Corporations face a 26.5% tax rate and a 16.6% tax on foreign income under a bill passed Wednesday by the House Ways and Means Committee.
The bill is the first in a series of steps to raise some $2.1 trillion over 10 years to help lower taxes on middle-income households and pay for Biden administration legislative priorities, which are proceeding through Congress on separate tracks.
The bill is pared back from what the administration proposed but would still represent a major increase that CFOs would have to incorporate into their tax planning should it pass.
Although much of the bill’s focus is on the individual side of the tax code — it would raise the top rate to 39.6% and add a separate bracket for households earning $5 million or more, among other things — the bill’s corporate provisions are substantial.
First is the increase in the top corporate rate to 26.5%, from 21% today. The rate is lower than the 28% sought by the administration but higher than the 25% under discussion in the Senate. The rate applies to companies reporting $5 million in income and up; for small companies, those with less than $400,000 in income, the rate would drop to 18%, and for companies earning between $400,000 and $5 million, the rate would stay at 21%.

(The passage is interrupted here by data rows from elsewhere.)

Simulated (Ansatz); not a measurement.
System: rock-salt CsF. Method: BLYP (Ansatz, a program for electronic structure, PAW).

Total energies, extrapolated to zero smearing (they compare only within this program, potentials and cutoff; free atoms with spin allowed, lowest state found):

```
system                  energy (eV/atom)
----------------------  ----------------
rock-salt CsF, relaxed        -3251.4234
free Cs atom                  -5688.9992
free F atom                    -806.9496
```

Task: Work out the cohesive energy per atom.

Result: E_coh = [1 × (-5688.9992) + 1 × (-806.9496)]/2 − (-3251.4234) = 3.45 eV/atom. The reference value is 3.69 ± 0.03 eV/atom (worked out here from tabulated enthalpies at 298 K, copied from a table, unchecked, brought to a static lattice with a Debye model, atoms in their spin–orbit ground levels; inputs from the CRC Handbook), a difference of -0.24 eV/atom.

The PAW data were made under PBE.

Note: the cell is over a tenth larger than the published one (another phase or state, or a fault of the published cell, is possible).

The bill would tax income generated outside the United States in several ways, starting with a cut in the deduction for global intangible low-tax income (GILTI), which would create a 16.6% tax on foreign income, up from 10.5%, when calculated against the 26.5% corporate rate. The deduction for foreign-derived intangible income (FDII) would be cut as well.
There would be two other impacts on GILTI. The exemption for a 10% return on the average adjusted basis of foreign tangible property would drop to 5%, and GILTI would be calculated on a country-by-country basis, which is intended to prevent companies from offsetting GILTI amounts between high-tax and low-tax countries.
Investment, operational decisions
Other changes could impact companies’ business decisions. Capitalization and acquisition deals, for example, could be impacted by changes to carried interest rates. The bill would raise the threshold for when general partners in private equity funds could get their income taxed at the 20% capital gains rate rather than the marginal tax rate on regular income, which can be as high as 37%. The bill would extend the holding period before the capital gains rate kicks in, potentially impacting PE firms’ decisions on timing and duration of investments.
The bill also includes $80 billion for stepped-up tax-law enforcement, which would enable the IRS to increase audits and deploy new technology to spot problems. That could force companies to beef up their tax staff and devote more resources to compliance.
Absent from the bill is anything like the 2% excise tax on stock buybacks that has been introduced in the Senate, but that provision could end up in the final bill if it’s needed to win Senate backing.
That provision is intended to encourage companies to plow more of their cash into productive investment like new facilities, wage increases and research rather than in stock repurchases, which benefit stockholders by reducing dilution and increasing share value. CFOs have pointed to supply chain constraints and other macroeconomic issues standing in the way of more capital expenditures as one of the reasons for share buybacks, so the tax could complicate companies’ cash plans.
The Ways & Means bill faces a number of hurdles to passage. It moved out of the committee with no Republican votes and one Democratic defector, suggesting little room for maneuver in the full House. It then must be reconciled with whatever comes out of the Senate. In addition to the lower corporate tax rate and the 2% excise tax on stock buybacks, the Senate bill could be more scaled back to accommodate the chamber’s fiscally conservative Democrats, including Joe Manchin (W.Va.) and Kyrsten Sinema (Ariz.).